The commission will include parliament's position in its overall EU budget proposals for next year, set to be published on 20 April. The Council of Ministers - the EU institution which represents member states - has said it plans to cut its 2012 budget by 4.4 percent.

In adopting the report on Wednesday, MEPs also rejected an amendment to save money by ensuring flights under four hours were carried out on economy class, citing procedural reasons. At present, MEP travel is reimbursed to the level of a business class flight or a first class rail ticket.

The rejected amendment would have saved between €15 to €20 million a year, according to its proposers Helga Trüpel (Greens/EFA), Lajos Bokros (ECR), Jurgen Klute (GUE/NGL) and Miguel Portas (GUE/NGL).

Fernandes said travel savings should be made in 2012, but argued that an alteration to the MEP rulebook - known as the members' statute - was needed to accomplish this, rather than the annual budget-setting procedure.

A parliamentary source defended the decision. "Most MEPs agree that economy-flex tickets are okay, but they think the budget procedure is not the way to do this," the official said on condition of anonymity.

Plans to move ahead with a House of European History also caused controversy, with Conservative MEP Lajos Bokros saying the proposals were being pushed through by parliament's top officials, known as the bureau, but would come from the parliament's overall budget.
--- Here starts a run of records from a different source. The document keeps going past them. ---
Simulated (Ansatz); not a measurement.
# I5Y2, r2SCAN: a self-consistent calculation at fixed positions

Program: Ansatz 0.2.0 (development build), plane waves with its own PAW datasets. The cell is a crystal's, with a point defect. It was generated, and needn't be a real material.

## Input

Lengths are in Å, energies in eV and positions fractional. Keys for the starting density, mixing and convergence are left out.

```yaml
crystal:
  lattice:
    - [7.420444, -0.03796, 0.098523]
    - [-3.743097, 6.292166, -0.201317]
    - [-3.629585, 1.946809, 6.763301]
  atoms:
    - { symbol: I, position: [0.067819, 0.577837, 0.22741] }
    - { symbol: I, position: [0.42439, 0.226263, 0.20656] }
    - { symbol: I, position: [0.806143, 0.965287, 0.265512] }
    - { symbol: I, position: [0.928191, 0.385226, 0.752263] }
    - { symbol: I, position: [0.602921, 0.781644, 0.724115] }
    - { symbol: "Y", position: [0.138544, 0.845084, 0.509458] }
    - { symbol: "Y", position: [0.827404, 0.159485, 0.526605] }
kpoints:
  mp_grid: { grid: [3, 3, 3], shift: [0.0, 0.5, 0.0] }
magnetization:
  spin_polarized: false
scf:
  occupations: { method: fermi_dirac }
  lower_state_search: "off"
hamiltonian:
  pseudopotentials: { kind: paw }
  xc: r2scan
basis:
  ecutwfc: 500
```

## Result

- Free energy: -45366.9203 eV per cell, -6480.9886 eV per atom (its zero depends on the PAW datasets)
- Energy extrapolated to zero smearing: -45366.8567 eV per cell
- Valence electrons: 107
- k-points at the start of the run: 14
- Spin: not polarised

The museum is intended to showcase European history from 1945, costing an estimated €60 million to establish and €13.45 million per year to run. "We do not need the House of European History. As Europe is losing competitiveness and geopolitical weight, it is becoming a museum anyway," said Bokros.

Others have noted that the chair of parliament's budget committee, centre-right MEP Alain Lamassoure, also sits on the museum's boards of trustees, raising a conflict of interests.